Asymptotic Symmetry Groups of Long-Ranged Gauge Configurations

TL;DR

This paper investigates the structure of asymptotic symmetry groups in gauge and gravitational theories with long-range fields, revealing discrete symmetries' role and their implications for physical configurations like monopoles and spacetime rotations.

Contribution

It introduces a general framework for understanding asymptotic symmetries in theories with long-range fields, highlighting the significance of discrete subgroups and their effects on physical solutions.

Findings

Asymptotic symmetry group for dyon in SO(3) Yang-Mills-Higgs is Z_{|m|}×ℝ.

Discrete symmetries can extend the rotation group in gravity from SO(3) to SU(2).
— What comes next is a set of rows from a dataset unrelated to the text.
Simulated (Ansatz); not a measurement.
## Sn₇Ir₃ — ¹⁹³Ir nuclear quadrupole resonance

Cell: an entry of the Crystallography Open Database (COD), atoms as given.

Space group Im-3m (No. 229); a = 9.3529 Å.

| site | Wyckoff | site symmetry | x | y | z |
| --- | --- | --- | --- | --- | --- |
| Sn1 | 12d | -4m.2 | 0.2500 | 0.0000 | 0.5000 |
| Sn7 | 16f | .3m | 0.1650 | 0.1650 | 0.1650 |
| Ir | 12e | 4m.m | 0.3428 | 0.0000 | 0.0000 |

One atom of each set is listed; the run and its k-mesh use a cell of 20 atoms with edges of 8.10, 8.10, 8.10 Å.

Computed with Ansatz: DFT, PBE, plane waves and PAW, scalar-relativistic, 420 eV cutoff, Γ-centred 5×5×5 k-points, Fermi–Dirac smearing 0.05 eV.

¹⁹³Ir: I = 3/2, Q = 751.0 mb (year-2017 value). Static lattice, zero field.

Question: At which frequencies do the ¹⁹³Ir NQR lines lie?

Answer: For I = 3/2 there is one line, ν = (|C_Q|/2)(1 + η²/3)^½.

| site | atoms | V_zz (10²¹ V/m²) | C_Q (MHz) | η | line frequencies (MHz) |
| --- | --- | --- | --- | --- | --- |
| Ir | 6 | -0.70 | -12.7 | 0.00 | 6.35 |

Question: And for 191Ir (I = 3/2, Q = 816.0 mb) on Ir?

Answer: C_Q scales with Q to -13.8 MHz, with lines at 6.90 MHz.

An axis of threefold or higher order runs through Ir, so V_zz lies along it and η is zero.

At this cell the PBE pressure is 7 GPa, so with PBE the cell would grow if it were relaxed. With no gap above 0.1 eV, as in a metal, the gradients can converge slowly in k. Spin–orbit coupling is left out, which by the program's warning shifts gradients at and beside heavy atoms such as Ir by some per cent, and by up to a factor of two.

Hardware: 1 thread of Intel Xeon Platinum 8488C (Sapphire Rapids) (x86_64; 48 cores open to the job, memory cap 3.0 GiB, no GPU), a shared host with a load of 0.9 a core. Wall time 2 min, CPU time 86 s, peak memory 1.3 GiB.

Proper physical symmetries include those from gauge transformations reaching infinity or asymptotically trivial ones outside the connected component.

Abstract

We make some general remarks on long-ranged configurations in gauge or diffeomorphism invariant theories where the fields are allowed to assume some non vanishing values at spatial infinity. In this case the Gauss constraint only eliminates those gauge degrees of freedom which lie in the connected component of asymptotically trivial gauge transformations. This implies that proper physical symmetries arise either from gauge transformations that reach to infinity or those that are asymptotically trivial but do not lie in the connected component of transformations within that class. The latter transformations form a discrete subgroup of all symmetries whose position in the ambient group has proven to have interesting implications. We explain this for the dyon configuration in the $SO(3)$ Yang-Mills-Higgs theory, where we prove that the asymptotic symmetry group is $Z_{|m|}\times \Re$ where $m$ is the monopole number. We also discuss the application of the general setting to general relativity and show that here the only implication of discrete symmetries for the continuous part is a possible extension of the rotation group $SO(3)$ to $SU(2)$.